Uber CEO Dara Khosrowshahi doesn't believe in regrets, but as he looks back on his first year leading the company, he sees one thing he'd like to have changed more quickly.
Uber's corporate culture was in dire need of an overhaul when Khosrowshahi took the job. He's made progress, but in an interview with CNNMoney ahead of his one-year anniversary as chief executive, Khosrowshahi said, "If there's one area that I would have liked to change faster, it is to execute more fully on our cultural transformation as a company internally, across all levels at the company."
"It will never be done," he said. "It's a continuous exercise. If I talk to you next year, I hope to be further along on the exercise than I am right now."
It was one year ago Monday that word leaked that Khosrowshahi was leaving a comfy gig as the head of Expedia to lead what was at the time the most dysfunctional company in tech. Founder and CEO Travis Kalanick had made such a mess of things that the board finally pushed him out four months after harassment and sexism allegations rocked the company.
Khosrowshahi arrived to his first official day of work on September 5 with a daunting to-do list. Uber faced a slew of sexual harassment and gender discrimination allegations. It was embroiled in a messy lawsuit with Waymo. Several executive roles were vacant, its drivers were on the verge of revolt and its losses were widening.
Khosrowshahi told CNNMoney the past year has been such a whirlwind that it feels like he's celebrating his one-month anniversary, not marking the passage of an entire year.

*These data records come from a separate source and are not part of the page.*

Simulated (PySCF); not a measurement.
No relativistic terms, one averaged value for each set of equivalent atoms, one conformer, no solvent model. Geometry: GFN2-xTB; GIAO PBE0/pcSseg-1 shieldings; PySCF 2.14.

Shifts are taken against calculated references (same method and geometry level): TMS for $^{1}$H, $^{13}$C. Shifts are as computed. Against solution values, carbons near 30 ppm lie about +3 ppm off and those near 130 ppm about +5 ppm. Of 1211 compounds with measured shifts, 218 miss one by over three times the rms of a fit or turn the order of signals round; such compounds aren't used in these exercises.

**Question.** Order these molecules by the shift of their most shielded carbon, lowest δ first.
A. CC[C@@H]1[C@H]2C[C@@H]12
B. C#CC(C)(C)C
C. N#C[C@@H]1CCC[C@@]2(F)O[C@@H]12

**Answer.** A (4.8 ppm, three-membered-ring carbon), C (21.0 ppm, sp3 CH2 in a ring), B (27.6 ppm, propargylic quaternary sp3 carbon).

"It's been filled with good days and bad days," he said. "The good news is that the good days are outnumbering the bad days more recently. But I didn't get into this expecting an easy ride. It's been just as challenging as I expected."
Arguably the most pressing task Khosrowshahi faced was reshaping the company culture and abolishing Kalanick's anything-goes, growth-at-all-costs ethos. He said Uber has made "enormous strides" when it comes to its attitude towards dealing with regulators, for example.
Early on in his tenure, he revamped the company's cultural norms, ditching attitudes like "Always Be Hustlin" and "Superpumped" in favor of things like "Customer Obsessed" and "We Do The Right Thing."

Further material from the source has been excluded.